“The baguette is envied around the world. We must preserve its excellence and our expertise, and it is for this reason that it should be heritage-listed,” the French leader told Europe Radio 1 following a meeting with French master bakers in Paris on Friday.
Ahead of the meeting at the Élysée Palace, the head of the French baking and pastry union, Dominique Anract, compared the art of baguette-making to the Eiffel Tower, arguing both are among the most recognizable symbols of France. But while the Eiffel Tower enjoys international protection, the humble French bread is defenseless in the face of supermarket chains’ onslaught.
“When I see the growing dominance of French supermarkets and convenience stores in the sale of bread, I say to myself that we must act,” Antract told the website Atabula, adding that he could not help feeling “indignant” about the quality of what is sold as baguettes in the malls and corner shops.
The French government’s efforts to preserve the nation’s culinary attraction can be traced back to 1993, when the notion of what makes a traditional baguette was enshrined in the so-called “bread decree.” According to the decree, the genuine baguette must be made out of four ingredients: flour, water, salt and yeast – and contain no additives. It is also forbidden for the bread to be frozen before it is put on the shelves.
The decree has not lost its importance over the years. In 2015, Google celebrated its 22nd anniversary with a special doodle.
However, it was the art of Neapolitan pizza-making, or ‘Pizzaiuolo,’ earning its spot on UNESCO’s Intangible Cultural Heritage list last year that pushed French bakers to request the same recognition for the French culinary staple.
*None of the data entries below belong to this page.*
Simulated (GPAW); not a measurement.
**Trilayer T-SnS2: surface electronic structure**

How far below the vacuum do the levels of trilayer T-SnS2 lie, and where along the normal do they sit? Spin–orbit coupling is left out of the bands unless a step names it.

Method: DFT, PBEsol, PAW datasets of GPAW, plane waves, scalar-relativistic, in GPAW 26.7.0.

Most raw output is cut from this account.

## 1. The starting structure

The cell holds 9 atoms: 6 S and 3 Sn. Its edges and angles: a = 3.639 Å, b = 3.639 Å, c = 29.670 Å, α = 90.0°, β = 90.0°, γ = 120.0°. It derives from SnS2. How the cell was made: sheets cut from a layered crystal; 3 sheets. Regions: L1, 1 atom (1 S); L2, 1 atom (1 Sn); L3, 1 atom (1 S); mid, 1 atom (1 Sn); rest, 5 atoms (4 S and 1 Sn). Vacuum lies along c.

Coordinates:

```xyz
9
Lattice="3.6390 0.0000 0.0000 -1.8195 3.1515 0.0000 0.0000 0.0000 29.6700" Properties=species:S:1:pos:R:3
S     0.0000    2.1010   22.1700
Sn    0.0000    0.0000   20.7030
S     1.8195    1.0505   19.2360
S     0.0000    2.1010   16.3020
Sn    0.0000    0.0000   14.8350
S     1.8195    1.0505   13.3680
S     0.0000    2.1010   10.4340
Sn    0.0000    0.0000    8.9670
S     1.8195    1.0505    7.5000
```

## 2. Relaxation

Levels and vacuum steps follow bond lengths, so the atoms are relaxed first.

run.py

“I know our bakers, they saw the Neapolitans succeed in getting their pizza classified under UNESCO world heritage and they said ‘Why not the baguette?’ and they’re right!” Macron said. The French leader noted that eating the world-famous bread remains “a morning, midday and evening tradition for the French.”
If the French government’s quest proves successful, then baguette-making is poised to join the list of some 470 activities protected by the UNESCO, among them Kyrgyzstan’s game of dead goat polo, Dutch windmills, Belgium’s beer culture and Germany’s organ craftsmanship.